Title: President, Newark Public Schools Advisory Board
Why he matters: Jeffries has been the most public face of the Newark school community as it has gone through a tumultuous few months in the aftermath of the $100 million gift announcement from Facebook founder Mark Zuckerberg. During that time, the state that operates the district has launched a search for a new superintendent that is down to two finalists, and stirred up public protests about plans to consolidate district schools and expand charters in the city.
Why he may matter less soon: In trying to balance the Christie administration’s reform agenda and the community’s cry for local say, Jeffries has stepped on a few political toes, including those of his own board. Three seats on the board are up for vote today, and even Jeffries admits his days as president may be numbered.

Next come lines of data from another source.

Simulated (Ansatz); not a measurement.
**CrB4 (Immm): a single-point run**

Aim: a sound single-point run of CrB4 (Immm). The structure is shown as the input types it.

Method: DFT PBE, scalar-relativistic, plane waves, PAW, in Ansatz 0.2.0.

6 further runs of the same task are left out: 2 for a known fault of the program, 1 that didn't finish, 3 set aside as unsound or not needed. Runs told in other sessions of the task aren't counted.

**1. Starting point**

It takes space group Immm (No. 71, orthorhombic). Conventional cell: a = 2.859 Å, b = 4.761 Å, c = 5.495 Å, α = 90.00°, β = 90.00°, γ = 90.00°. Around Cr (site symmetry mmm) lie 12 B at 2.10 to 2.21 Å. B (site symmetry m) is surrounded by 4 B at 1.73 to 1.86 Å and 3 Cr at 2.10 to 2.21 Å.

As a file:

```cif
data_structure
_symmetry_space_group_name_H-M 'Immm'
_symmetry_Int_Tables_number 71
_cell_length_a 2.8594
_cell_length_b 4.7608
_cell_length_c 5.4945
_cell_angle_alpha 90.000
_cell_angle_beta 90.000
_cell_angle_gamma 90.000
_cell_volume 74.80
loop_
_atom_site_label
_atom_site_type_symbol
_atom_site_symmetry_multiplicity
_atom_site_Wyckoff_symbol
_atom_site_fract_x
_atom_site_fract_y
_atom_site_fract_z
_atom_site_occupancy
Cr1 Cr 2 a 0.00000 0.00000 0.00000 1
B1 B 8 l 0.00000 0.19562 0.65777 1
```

No stranger to adversity: A native Newarker, Jeffries had a tough childhood, to say the least. His mother was murdered when he was 10, and he and his younger sister were raised by their grandmother, mostly in the South Ward. He won a scholarship to Seton Hall Preparatory School, went on to attend Duke University and then Columbia University Law School. “Since then I have been trying to give back for what I received,” he said.
Law career: Upon graduation, Jeffries served as law clerk to NAACP counsel-turned-federal judge Nathaniel Jones of the Sixth Circuit in Cincinnati. After a stop in Washington, D.C., he came back to Newark — first as a fellow at Gibbons law firm and then as a professor at Seton Hall Law School. In 2008, he was named chief counsel to former state Attorney General Anne Milgram. He is now back at Seton Hall.
One case that hasn’t gone away: While at Gibbons, Jeffries was involved in the class-action suit against the Newark public schools over their special education policies and programs. That was 2001. The case remains pending.
The last year: Standing at the podium when the Zuckerberg gift was announced last fall, Jeffries was seen as an charismatic bridge between Gov. Chris Christie and his push to reform the schools and the community’s effort to have a prominent voice in the decisions. Jeffries had been elected to the board the spring before with a near-record turnout. But in what he described as a “baptism by fire,” the good will disappeared quickly this winter with the disclosure the state had consolidation plans in the works already. That left Jeffries caught in the middle, trying to make peace in what were increasingly contentious community meetings.
The last month: It got trickiest when the advisory board unexpectedly voted against the district’s plan to open new magnet high schools next year, much to Jeffries’ chagrin. He publicly blamed the decision in part on members he said were beholden to North Ward power broker Steve Adubato Sr., an accusation that drew immediate rebuke from Adubato and was viewed by some as political suicide.
He has not backed down much: “It has become increasingly clear to me why the children have not received the quality education they deserve is due to the politics in this city and the many people invested in the status quo.”
The day after: Today’s election includes three candidates on a ticket backed by Adubato. Although Jeffries ended up endorsing one of the three, few think his presidency will survive if the ticket wins. “We shall see,” he said. “But I didn’t run for this board to be its president, but to help the children.”
Family: His wife, Tenagne Girma Jeffries, is an accounts director for an advertising agency. They have two young children.